The Hog Island Oyster Company, located near Point Reyes Station, supplies the Bay Area with local farm-raised Manila clams year-round; in other parts of the country, littleneck clams are easier to find. The juices of these small, quick-cooking clams enrich the anise-scented white wine broth here.
More Clam Recipes
3/4 pound whole wheat linguine or fettuccine
1/4 cup extra-virgin olive oil
2 baby fennel bulbs or 1 medium fennel bulb—halved, cored and cut into 1/4-inch dice
2 garlic cloves, chopped
3 dozen Manila or littleneck clams, scrubbed and rinsed
2/3 cup dry white wine
1/4 cup coarsely chopped flat-leaf parsley
How to Make It
In a large pot of boiling salted water, cook the linguine until al dente; drain.
Meanwhile, in a large saucepan, heat the olive oil. Add the diced fennel and chopped garlic and cook over moderate heat until the fennel is softened, about 10 minutes. Add the clams and the white wine, cover the saucepan and cook over moderately high heat until the clams open, about 5 minutes. Discard any clams that do not open.

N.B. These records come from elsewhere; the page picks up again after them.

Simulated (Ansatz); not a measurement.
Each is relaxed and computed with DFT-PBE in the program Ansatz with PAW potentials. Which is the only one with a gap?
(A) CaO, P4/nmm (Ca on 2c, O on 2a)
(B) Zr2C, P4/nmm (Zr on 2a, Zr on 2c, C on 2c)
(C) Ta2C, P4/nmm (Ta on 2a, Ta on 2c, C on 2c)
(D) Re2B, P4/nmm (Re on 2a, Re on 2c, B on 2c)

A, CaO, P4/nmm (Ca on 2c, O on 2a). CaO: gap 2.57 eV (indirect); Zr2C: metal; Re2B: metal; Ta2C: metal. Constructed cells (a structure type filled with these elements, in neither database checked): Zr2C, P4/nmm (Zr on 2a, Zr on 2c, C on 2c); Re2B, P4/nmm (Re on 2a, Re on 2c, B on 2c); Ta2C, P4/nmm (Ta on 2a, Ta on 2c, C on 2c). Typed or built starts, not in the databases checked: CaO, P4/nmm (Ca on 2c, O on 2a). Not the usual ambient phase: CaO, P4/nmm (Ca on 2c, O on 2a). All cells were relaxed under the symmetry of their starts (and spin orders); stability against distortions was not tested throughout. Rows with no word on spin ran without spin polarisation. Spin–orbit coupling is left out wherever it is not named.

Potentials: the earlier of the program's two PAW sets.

Add the cooked linguine to the clams and toss over moderate heat until the pasta is well coated, about 2 minutes. Sprinkle with the chopped parsley and season with salt. Transfer to warm bowls and serve right away.
There are only about 200 acres of vineyards in Marin County, which is about 30 minutes from Berkeley, California, but they produce some very good wines. For this simple seafood pasta, look for a Riesling, which has a crisp minerality that brings out the briny snap of the Manila clams.